Dai Greene, world champion 400 metres hurdler, put this most succinctly. ‘I can understand and sympathise with athletes who are trying to make teams, and all of a sudden they have new people ahead of them,’ he said.
On the money: Dai Greene
Perhaps hinting at the added motivation of association with the home team at an Olympics in London — after all, why didn’t Aldama try to declare for Britain prior to the Beijing Games — he added: ‘It is going to be interesting to see how many switch allegiances in the next few years. I’d like to think we won’t be saturated. It would be nice to turn up to championships with British athletes with British accents.’
If this makes him a xenophobe, a hypocrite or a plastic patriot, so be it.
Actually, I think it makes a few other people sound like dopes or dupes. And not for the first time, either.
Milan in a muddle at 4-0 up
Robin van Persie bristled at the idea that Arsenal’s 3-0 win over AC Milan had been glorious failure. ‘Glorious, yes, failure, no,’ he said. Steady on.

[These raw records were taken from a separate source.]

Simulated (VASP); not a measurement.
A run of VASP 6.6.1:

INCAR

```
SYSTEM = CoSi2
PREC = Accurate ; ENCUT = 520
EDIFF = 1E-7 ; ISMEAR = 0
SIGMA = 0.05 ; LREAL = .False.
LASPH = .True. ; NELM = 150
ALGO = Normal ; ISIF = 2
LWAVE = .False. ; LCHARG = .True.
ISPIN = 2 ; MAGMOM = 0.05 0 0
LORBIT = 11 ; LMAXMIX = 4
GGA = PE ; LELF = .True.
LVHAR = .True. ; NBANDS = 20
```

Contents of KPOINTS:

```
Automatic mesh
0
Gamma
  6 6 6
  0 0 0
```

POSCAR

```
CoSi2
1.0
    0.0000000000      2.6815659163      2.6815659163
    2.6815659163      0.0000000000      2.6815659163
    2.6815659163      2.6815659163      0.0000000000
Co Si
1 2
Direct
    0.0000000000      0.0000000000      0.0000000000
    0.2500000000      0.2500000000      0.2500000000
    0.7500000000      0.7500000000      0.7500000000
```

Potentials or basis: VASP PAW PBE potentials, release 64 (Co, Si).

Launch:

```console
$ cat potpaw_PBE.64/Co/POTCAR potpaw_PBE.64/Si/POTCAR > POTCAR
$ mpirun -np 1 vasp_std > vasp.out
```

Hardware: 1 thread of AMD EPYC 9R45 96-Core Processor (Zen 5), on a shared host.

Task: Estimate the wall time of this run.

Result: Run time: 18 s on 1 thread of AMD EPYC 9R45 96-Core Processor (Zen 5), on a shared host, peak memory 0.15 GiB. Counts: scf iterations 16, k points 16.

It made for a thrilling occasion, but there was a reason for Arsenal’s magnificent fightback last Tuesday, and why it then ground so frustratingly to a halt. Italian teams do not have a clue what to do with a 4-0 lead. The odd goal, they can handle, but four Nobody in Serie A leads by that margin early on; it frazzles their circuits.
At sixes and sevens: AC Milan begin to feel the fear after Laurent Koscielny's early opener
Remember when Inter Milan raced to 4-0 up in 35 minutes against Tottenham last season They fell apart so badly in the second half, the game almost ended in a draw. The combative spirit of English teams means that, even leading comprehensively at half-time, nothing is taken for granted. In Italy, with that margin separating the teams, the game is over. Inter had no plan for confronting a team that refused to play as if beaten, while four goals down; neither did Milan.
From the start, they were undecided whether to aim for an away goal, or sit back and defend, and ended up playing insipid halfway-house football that invited havoc. Then, at half-time, with Milan up by just a goal on aggregate, the game changed. Defend a 1-0 lead Arsenal had unwittingly blundered into Milan’s field of expertise.
Presented with a simple containing job, the Italians were comfortable once more and Arsenal could not break them down.
AND WHILE WE'RE AT IT… Jumping the Gunner
Oxlade-Chamberlain is ready to gatecrash Euro 2012 finals, stated a recent headline.
Really How Alex Oxlade-Chamberlain has never played a full international and England’s caretaker manager, Stuart Pearce, declined to select him against Holland.
This means England’s next permanent manager will need to have already made his mind up about the player remotely, or must fast-track him through two remaining games in time for the tournament, while also keeping abreast of Theo Walcott, Adam Johnson, Stewart Downing, Ashley Young, James Milner, Daniel Sturridge and perhaps even Steven Gerrard in the wide forward roles. Always presuming he is installed in time to name his own squad, of course.
Still, no pressing need for resolution is there Piece of cake, this England lark.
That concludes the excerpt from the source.